We know that for the operating system code is considered read only, and separate from data. It seems logical then that if programs can not modify code and have large amounts of common code, instead of replicating it for every executable it should be shared between many executables.
With virtual memory this can be easily done. The physical pages of memory the library code is loaded into can be easily referenced by any number of virtual pages in any number of address spaces. So while you only have one physical copy of the library code in system memory, every process can have access to that library code at any virtual address it likes.
Thus people quickly came up with the idea of a shared library which, as the name suggests, is shared by multiple executables. Each executable contains a reference essentially saying "I need library foo". When the program is loaded, it is up to the system to either check if some other program has already loaded the code for library foo into memory, and thus share it by mapping pages into the executable for that physical memory, or otherwise load the library into memory for the executable.
This process is called dynamic linking because it does part of the linking process "on the fly" as programs are executed in the system.
Libraries are very much like a program that never gets started. They have code and data sections (functions and variables) just like every executable; but no where to start running. They just provide a library of functions for developers to call.
Thus ELF can represent a dynamic library just as it does an executable. There are some fundamental differences, such as there is no pointer to where execution should start, but all shared libraries are just ELF objects like any other executable.
The ELF header has two mutually exclusive flags, ET_EXEC and ET_DYN to mark an ELF file as either an executable or a shared object file.
When you compile your program that uses a dynamic library, object files are left with references to the library functions just as for any other external reference.
You need to include the header for the library so that the compiler knows the specific types of the functions you are calling. Note the compiler only needs to know the types associated with a function (such as, it takes an int and returns a char *) so that it can correctly allocate space for the function call.[1]
Even though the dynamic linker does a lot of the work for shared libraries, the traditional linker still has a role to play in creating the executable.
The traditional linker needs to leave a pointer in the executable so that the dynamic linker knows what library will satisfy the dependencies at runtime.
The dynamic section of the executable requires a NEEDED entry for each shared library that the executable depends on.
Again, we can inspect these fields with the readelf program. Below we have a look at a very standard binary, /bin/ls
Example 9-1. Specifying Dynamic Libraries
$ readelf --dynamic /bin/ls
Dynamic segment at offset 0x22f78 contains 27 entries:
Tag Type Name/Value
0x0000000000000001 (NEEDED) Shared library: [librt.so.1]

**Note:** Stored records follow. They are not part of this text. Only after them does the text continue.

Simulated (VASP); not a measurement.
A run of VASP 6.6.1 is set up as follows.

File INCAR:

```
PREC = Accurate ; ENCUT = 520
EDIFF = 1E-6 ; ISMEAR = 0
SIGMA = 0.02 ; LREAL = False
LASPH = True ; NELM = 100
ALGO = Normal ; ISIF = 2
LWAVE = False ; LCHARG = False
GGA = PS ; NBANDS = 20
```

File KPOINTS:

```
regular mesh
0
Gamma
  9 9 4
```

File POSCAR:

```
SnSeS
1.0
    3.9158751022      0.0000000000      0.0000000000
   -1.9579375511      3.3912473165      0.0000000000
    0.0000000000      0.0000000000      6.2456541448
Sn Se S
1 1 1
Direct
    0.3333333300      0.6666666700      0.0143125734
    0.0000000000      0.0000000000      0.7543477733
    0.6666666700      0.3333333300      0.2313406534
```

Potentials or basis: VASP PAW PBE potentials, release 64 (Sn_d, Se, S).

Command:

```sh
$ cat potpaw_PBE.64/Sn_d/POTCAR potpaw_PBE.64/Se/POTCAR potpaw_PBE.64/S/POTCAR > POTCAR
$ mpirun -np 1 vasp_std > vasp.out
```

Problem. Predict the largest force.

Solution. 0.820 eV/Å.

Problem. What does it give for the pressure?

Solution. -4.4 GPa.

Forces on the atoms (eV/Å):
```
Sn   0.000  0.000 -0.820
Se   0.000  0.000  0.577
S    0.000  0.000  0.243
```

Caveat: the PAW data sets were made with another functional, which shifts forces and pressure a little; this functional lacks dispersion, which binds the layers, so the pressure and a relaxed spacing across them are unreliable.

0x0000000000000001 (NEEDED) Shared library: [libacl.so.1]
0x0000000000000001 (NEEDED) Shared library: [libc.so.6.1]
0x000000000000000c (INIT) 0x4000000000001e30
... snip ...
You can see that it specifies three libraries. The most common library shared by most, if not all, programs on the system is libc. There are also some other libraries that the program needs to run correctly.
Reading the ELF file directly is sometimes useful, but the usual way to inspect a dynamically linked executable is via ldd. ldd "walks" the dependencies of libraries for you; that is if a library depends on another library, it will show it to you.
Example 9-2. Looking at dynamic libraries
$ ldd /bin/ls
librt.so.1 => /lib/tls/librt.so.1 (0x2000000000058000)
libacl.so.1 => /lib/libacl.so.1 (0x2000000000078000)
libc.so.6.1 => /lib/tls/libc.so.6.1 (0x2000000000098000)
libpthread.so.0 => /lib/tls/libpthread.so.0 (0x20000000002e0000)
/lib/ld-linux-ia64.so.2 => /lib/ld-linux-ia64.so.2 (0x2000000000000000)
libattr.so.1 => /lib/libattr.so.1 (0x2000000000310000)
$ readelf --dynamic /lib/librt.so.1
Dynamic segment at offset 0xd600 contains 30 entries:
Tag Type Name/Value
0x0000000000000001 (NEEDED) Shared library: [libc.so.6.1]
0x0000000000000001 (NEEDED) Shared library: [libpthread.so.0]
... snip ...
We can see above that libpthread has been required from somewhere. If we do a little digging, we can see that the requirement comes from librt.
[1] | This has not always been the case with the C standard. Previously, compilers would assume that any function it did not know about returned an int. On a 32 bit system, the size of a pointer is the same size as an int, so there was no problem. However, with a 64 bit system, the size of a pointer is generally twice the size of an int so if the function actually returns a pointer, its value will be destroyed. This is clearly not acceptable, as the pointer will thus not point to valid memory. The C99 standard has changed such that you are required to specify the types of included functions. |